By Edwin Ekene Uhara
The debate over the plan by President Goodluck Jonathan to source $1 billion loan to fund the on-going military campaign against Boko Haram insurgency and other related security challenges facing the country is needless. It is needless because in fighting a war of this magnitude, enough resources are required to win the battle. It will be recalled that on Wednesday, July 16 2014, President Jonathan asked the National Assembly to approve government plan to take $1 billion loan to help in the prosecution of the on-going war against insurgency in the country.
Since then, both the conventional media and the social media has been a washed with different reactions; a development that prompted the Director-General of National Orientation Agency (NOA) as well as the Coordinator of the National Information Centre, Mr Mike Omeri to quickly set the records straight. He said: “The request was made because the military needs to re-stock. All countries do it and it is not for the Nigerian government to go and collect cash from somebody. It is a long term arrangement which most super powers of the world including the United States have exploited”. “This long process to be put together by the Federal Government is to ensure that there is transparency in it and that it is used for the purpose it is meant for. The loan is not just to fight Boko Haram but to re-stock the Armed Forces.”
Before now, Nigerians have been emphasising on the need to increase our military personnel and armament so as to be able to confront and defeat the security challenge posed by the menace of insurgency. For example, Sam Nda-Isaiah in one of his weekly commentaries in Leadership Newspaper has this to say “For decades, Nigeria has maintained a police force of 370,000 personnel. This is shameful for a country of 173 million people. For a start, we must immediately increase the nation’s police strength to a minimum of 1, 000, 000 personnel. Ultimately, Nigeria will need 4, 000, 000 well trained and well-armed police officers. And these must be recruited from Nigeria’s teeming unemployed graduates”.

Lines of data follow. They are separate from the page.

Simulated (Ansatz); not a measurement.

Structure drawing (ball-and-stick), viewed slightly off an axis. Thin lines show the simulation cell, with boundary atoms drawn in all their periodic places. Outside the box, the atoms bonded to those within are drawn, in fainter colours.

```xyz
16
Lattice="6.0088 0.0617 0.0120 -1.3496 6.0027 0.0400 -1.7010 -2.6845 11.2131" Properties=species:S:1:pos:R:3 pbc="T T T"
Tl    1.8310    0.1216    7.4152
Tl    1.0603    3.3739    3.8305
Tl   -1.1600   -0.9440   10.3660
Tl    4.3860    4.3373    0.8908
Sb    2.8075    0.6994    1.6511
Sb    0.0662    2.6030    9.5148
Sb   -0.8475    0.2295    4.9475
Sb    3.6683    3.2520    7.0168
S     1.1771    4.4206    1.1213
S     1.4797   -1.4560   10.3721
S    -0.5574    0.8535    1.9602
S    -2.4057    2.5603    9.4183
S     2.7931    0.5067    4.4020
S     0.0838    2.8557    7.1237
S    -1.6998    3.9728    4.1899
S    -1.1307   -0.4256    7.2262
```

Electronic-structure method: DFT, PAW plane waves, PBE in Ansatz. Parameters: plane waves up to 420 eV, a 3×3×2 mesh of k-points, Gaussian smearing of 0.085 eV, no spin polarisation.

While still emphasizing the need to increase our military strength, MrNda-Isaiah re-echoed what President Jonathan had earlier revealed in one of his official functions about our military strength. He said “In 1969, at the height of the civil war, Nigeria with a population of 56.1 million had 250, 000 soldiers.” But now, what do we have? We have 100, 000 soldiers with a population of about 173 million; and the President has asked the National Assembly to approve $1 billion plan to get credit to execute the on-going military campaign, some Nigerians are raising their eyebrows on the matter, even when it is glaring that our defence sector needs more personnel, money, training and procurement of more modern military hardware so as to confront the unfolding security challenges terrorism and its allies presents!
As we can see, the nature and pattern of warfare have changed globally; unlike in the past where the army was fighting a known and a visible enemy, what confronts us now is a travesty of the past! We are facing terrorist organisations whose main objective is to disorganise, humiliate and destroy lives and properties using guerrilla tactics. So, we can see that the use of Armoured Personnel Carrier and other combatant military hardware are obsolete! Hence, as realities change, we must assess such realities and make amends to get the desired results. This is why more advanced countries spend their huge budgets on new technologies as well as training personnel in line with the new trend. For example, the Obama Administration made a departure from the usual way of fighting war by investing heavily on intelligence gathering as well as acquisition and use of unmanned aircrafts known as drones. That is why the US Army can cause confusion in the camps of the
Taliban in Afghanistan or the camps of Hezbollah in Lebanon without boots on ground.
Funny enough, Nigerians have been calling for intelligence gathering in fighting insurgency, but here comes a President that has heeded their calls by asking the National Assembly to approve the $1 billion plan for the exercise, yet some are criticising the move.
Besides, why the President asked the National Assembly for the approval is because, the need for the expenditure was not captured in the budget. Hence, if the president should re-channel the defence money to the new area, it will amount to something else; so, to avoid situations like that, the President acted right. Therefore, the President being law abiding knows what he is doing and why he is doing it. Instead of chastising him, we should join him in his altruistic efforts to dislodge, disorganise, dismantle and defeat the enemies of our peace and freedom by asking the National Assembly to approve the $1 billion plan.